If we lack an official House of Lords, there are Bushes, Tafts, Simons, Rockefellers, Gores, Kennedys and Bayhs out to create a kindred phenomenon. Laura Bush is the only wife of a 1996 or 2000 major-party presidential nominee who has not yet entertained seeking a US Senate seat in her own right. The duchesses of Clinton, Dole and Gore have already considered (or acted).
A soft, blurry kind of cultural corruption has all but muted discussion. Dynasty is no longer a bad word, and in the wake of this semantic revision, the inheritance tax supported by Presidents from Lincoln to FDR has been renamed the "death tax" by George II and may be heading toward extinction. Small-business men from Maine to San Diego are already dreaming of founding personal dynasties, built on lobsters-by-mail or Buick dealerships.
Progressive taxation--only a memory for most--died in the 1980s as regressive FICA taxes replaced income levies as the heaviest tax paid by a majority of American families. The First Amendment to the US Constitution, in turn, is not far from being twisted by the courts to include fat-cat political donations within the protection of free speech. Cynics might suggest that George Orwell set his book 1984 two decades too early.

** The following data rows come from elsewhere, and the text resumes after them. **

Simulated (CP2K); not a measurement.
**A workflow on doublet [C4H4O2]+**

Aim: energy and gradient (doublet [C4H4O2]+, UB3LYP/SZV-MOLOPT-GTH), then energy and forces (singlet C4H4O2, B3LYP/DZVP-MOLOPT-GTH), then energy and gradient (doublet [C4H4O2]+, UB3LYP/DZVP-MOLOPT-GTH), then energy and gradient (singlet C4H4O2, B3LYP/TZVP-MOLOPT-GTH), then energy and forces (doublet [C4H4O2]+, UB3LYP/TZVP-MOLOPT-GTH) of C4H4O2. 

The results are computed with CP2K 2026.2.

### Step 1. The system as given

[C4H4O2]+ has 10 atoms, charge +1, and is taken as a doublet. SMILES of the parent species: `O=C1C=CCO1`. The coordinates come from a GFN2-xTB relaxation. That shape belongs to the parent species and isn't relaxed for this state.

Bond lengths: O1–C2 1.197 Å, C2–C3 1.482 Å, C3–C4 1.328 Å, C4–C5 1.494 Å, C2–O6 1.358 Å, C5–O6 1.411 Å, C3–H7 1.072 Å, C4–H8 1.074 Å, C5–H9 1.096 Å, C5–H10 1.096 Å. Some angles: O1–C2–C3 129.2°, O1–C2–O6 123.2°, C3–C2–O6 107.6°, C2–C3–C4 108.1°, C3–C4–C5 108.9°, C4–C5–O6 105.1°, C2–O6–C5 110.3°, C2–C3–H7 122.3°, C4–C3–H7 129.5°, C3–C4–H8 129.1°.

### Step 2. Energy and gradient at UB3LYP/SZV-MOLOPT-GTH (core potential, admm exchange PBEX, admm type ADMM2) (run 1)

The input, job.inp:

But democracy is being eroded more by money and its power than by skilled semantics. For want of insights and data often unobtainable from the corporate media, the public opinion vital to US democracy has trouble remaining vigorous and informed. Many politicians are themselves part of the national economic elite, and others depend on that elite for campaign funding. History tells us that America overcame kindred problems in the Progressive era a century ago. The national will to do so again, however, is hardly clear.